Band:URUK HAI
Title: Legends Of Fire & Death
Format: A 3" CDr release on the Smell The Stench label (Australia) from 2013, no catalogue reference. It has two glossy colour inlay panels, front and rear, and the 3 inch disc is held inside within a white paper envelope.
Edition:20 unnumbered copies
Track Listing:
01. A Lonely Place To Die 3:12
02. Breath Of Fire 8:31
03. Elbenlicht 2:26
Another little delight from the ever prolific Uruk Hai project: this 3" CDr was released in 2013 by lovable nutter Leigh Stench (of Smell The Stench renown) as part of a small series of releases in this format, all now long sold out and dispersed around the globe.
"Legends Of Fire & Death" has a running time of under 15 minutes, so if you're in the mood for a quick bit of blackened ambiance in the morning before work then this is the ideal little CD for you. Convenient, and it does what it says on the tin!
Let's start with shortest song 'Elbenlicht', a sparkling jewel of a piano based melody, illuminating the pathways of Fangorn as it goes. Not to be confused with the longer 'Elbenlicht' from 4-way split release "Guardians Of The Rings", this is a little gem of a song and - much like a good miniskirt - what it shows in its brevity is its strength.
'A Lonely Place To Die' is also a short track, again a pure instrumental one, and packed with an overbearing sort of maudlin that indeed directs your imagination to thoughts of death and solitude. If the aim of the game was to depress then it's a job well done here, that's for certain! Much like the terminally morose tune that was Rezső Seress' so-called suicide song 'Gloomy Sunday' from 1933, listening to this song is not to be risked if you're feeling down or even remotely out of sorts.

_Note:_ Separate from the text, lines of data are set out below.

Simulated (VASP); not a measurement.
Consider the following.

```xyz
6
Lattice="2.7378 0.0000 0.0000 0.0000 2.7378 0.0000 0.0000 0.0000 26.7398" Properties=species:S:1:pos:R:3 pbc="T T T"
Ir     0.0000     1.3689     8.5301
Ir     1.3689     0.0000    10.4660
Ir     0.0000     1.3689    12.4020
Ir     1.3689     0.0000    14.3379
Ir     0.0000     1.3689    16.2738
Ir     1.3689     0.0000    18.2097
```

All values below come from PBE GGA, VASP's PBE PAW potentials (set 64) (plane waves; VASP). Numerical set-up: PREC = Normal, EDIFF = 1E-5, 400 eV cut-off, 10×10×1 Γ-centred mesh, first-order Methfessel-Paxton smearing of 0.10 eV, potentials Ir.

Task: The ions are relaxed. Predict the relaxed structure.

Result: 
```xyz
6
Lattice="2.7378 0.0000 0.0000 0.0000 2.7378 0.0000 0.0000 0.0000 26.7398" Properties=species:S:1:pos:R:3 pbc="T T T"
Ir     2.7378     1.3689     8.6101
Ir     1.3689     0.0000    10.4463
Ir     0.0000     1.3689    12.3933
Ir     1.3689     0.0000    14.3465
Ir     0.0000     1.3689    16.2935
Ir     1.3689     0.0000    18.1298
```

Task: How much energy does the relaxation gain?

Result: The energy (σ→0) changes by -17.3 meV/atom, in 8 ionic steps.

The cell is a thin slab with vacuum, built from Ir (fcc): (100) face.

I'm sure there are all sorts of clever compositional reasons why this tune has the effect that it does, but I fear you'd need a musician or psychologist to explain those to you. Suffice to say, it's chilling and melancholy, and if you've ever wondered how it might feel to be curled up and alone in a barren corner of the Lonely Mountains waiting for your imminent demise then this song probably gets you as close to that feeling as you'd really ever want to be...
Which leaves us with middle track, 'Breath Of Fire', the longest on the disc by some margin and rather a diverse thing too. Part ambient, part drone, part Hugin and part something else, it's all rather odd really. With a title that more than alludes to dragons, and passages of the song that could easily be actual field recordings of - well - the passage of a dragon, it's a track that will leave you scratching your beard and reaching for the play button to hear it all again, just to make sure you didn't miss anything the last time around.
A very nice little release indeed, and another nicely presented and highly limited edition collectible from the esteemed STS label.